You can even supply a custom file with -Dcontent.types.user.table=.....

michael-o avatar Aug 06 '20 17:08 michael-o

@chrisbeckey What is your stance on my previous comment?

michael-o avatar Aug 06 '20 20:08 michael-o

@michael-o I'm not sure I understand the comment. "guessContentTypeFromStream" is invoked if the source is an InputStream, not when reading from a File, there is no extension available to determine the content from.

chrisbeckey avatar Aug 07 '20 12:08 chrisbeckey

@chrisbeckey I was referring to this block: https://github.com/battleblow/openjdk-jdk8u/blob/bsd-port/jdk/src/share/classes/java/net/URLConnection.java#L1434-L1562

michael-o avatar Aug 07 '20 12:08 michael-o

@michael-o Is there a better way to determine content from a Stream (not from a file name, which is handled separately)?

chrisbeckey avatar Aug 07 '20 13:08 chrisbeckey

@chrisbeckey Not with external libraries.

michael-o avatar Aug 07 '20 13:08 michael-o

@michael-o assuming you meant "Not WITHOUT external libraries." ? IMHO, URLConnection functions over the activation library has the benefit of simplicity. Changing the POM to add the JDK11 profile (and the activation within that) has maintenance implications that are not commensurate with the benefit, considering that this feature has not been previously requested. In effect using URLConnection will address the majority of use cases with about a dozen lines of code and little expected maintenance. Of course, reasonable opinions may differ ...

chrisbeckey avatar Aug 07 '20 14:08 chrisbeckey

I will pick this up by the end of the week.

michael-o avatar Aug 12 '20 16:08 michael-o

There are still statements which have not been responded to. Until then this PR will remain open.

michael-o avatar Aug 17 '20 09:08 michael-o

Still interested in completing this?

michael-o avatar Nov 19 '20 09:11 michael-o

As a note: My (minor) issue could have benefited from this: https://issues.apache.org/jira/browse/MDEPLOY-289

The summary is our enterprise (amazon) used custom maven repository proxies. It would be nice to not default/guess content type when missing.

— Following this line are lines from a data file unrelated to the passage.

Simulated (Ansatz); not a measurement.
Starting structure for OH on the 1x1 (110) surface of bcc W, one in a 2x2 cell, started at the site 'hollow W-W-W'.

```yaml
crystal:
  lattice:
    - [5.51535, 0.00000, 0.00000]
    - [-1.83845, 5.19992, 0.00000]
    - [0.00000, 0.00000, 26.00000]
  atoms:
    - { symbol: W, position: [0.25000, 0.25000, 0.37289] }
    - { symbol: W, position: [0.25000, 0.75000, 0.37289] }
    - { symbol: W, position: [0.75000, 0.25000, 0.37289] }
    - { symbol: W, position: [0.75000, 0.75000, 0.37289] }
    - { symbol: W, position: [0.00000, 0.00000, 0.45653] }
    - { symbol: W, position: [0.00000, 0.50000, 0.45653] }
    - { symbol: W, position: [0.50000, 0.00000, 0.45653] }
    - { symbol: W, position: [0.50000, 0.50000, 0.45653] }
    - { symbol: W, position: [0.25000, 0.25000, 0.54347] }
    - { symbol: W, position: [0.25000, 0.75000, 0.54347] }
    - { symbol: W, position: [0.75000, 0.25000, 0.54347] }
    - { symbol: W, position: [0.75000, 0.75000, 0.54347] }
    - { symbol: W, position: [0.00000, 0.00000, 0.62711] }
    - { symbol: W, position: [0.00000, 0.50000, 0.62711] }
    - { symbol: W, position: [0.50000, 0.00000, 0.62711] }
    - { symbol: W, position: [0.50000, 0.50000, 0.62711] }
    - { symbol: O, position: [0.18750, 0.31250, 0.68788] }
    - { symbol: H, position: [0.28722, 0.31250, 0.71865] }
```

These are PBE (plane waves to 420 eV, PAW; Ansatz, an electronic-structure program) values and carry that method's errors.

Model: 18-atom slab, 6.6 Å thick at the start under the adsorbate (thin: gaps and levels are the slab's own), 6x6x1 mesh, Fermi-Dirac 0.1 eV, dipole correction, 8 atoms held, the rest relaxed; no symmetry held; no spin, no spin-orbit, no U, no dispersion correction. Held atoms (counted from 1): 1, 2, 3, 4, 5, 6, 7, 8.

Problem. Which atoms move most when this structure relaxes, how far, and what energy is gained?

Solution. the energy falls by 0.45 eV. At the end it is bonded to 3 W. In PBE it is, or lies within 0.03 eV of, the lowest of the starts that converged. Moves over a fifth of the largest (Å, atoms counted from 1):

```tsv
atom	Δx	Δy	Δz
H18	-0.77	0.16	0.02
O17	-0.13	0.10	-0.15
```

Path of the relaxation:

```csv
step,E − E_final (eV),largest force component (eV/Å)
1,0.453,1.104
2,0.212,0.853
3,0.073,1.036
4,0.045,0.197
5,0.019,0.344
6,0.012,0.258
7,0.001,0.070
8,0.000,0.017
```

booniepepper avatar Dec 08 '21 19:12 booniepepper

Closed by accident

michael-o avatar Dec 09 '21 10:12 michael-o

I am still interested in seen this land.

In our case the WAF complained about the absence of a content-type header when uploading a JAR. I guess it would have been fine seeing application/octet-stream - had there been a header at all. (sorry, if there's a separate issue for that, didn't find one)

[DEBUG] http-outgoing-0 >> PUT /artifactory/the/rest/is/redacted.jar HTTP/1.1
[DEBUG] http-outgoing-0 >> Cache-control: no-cache
[DEBUG] http-outgoing-0 >> Pragma: no-cache
[DEBUG] http-outgoing-0 >> User-Agent: Apache-Maven/3.8.5 (Java 11.0.9.1; Mac OS X 10.16)
[DEBUG] http-outgoing-0 >> Content-Length: 17856154
[DEBUG] http-outgoing-0 >> Host: my.artifactory.host
[DEBUG] http-outgoing-0 >> Connection: Keep-Alive
[DEBUG] http-outgoing-0 >> Expect: 100-continue
[DEBUG] http-outgoing-0 >> Cookie: SCDID_S=redacted$$
[DEBUG] http-outgoing-0 >> Accept-Encoding: gzip,deflate
[DEBUG] http-outgoing-0 >> Authorization: Basic *redacted*
[DEBUG] http-outgoing-0 << HTTP/1.1 100 Continue

P.S. Maybe the description of this PR should mention that it'll fix https://issues.apache.org/jira/browse/WAGON-599.

marcelstoer avatar Sep 21 '22 15:09 marcelstoer

This is a bug in your WAF: https://www.rfc-editor.org/rfc/rfc9110.html#name-content-type Nothing wrong with the request

michael-o avatar Sep 21 '22 16:09 michael-o

I didn't claim there be anything "wrong" with the request. Of course we can adjust the security profile in the WAF such that it allows PUT requests without content-type (which we did). Still, I see this PR as a useful addition to wagon.

marcelstoer avatar Sep 21 '22 17:09 marcelstoer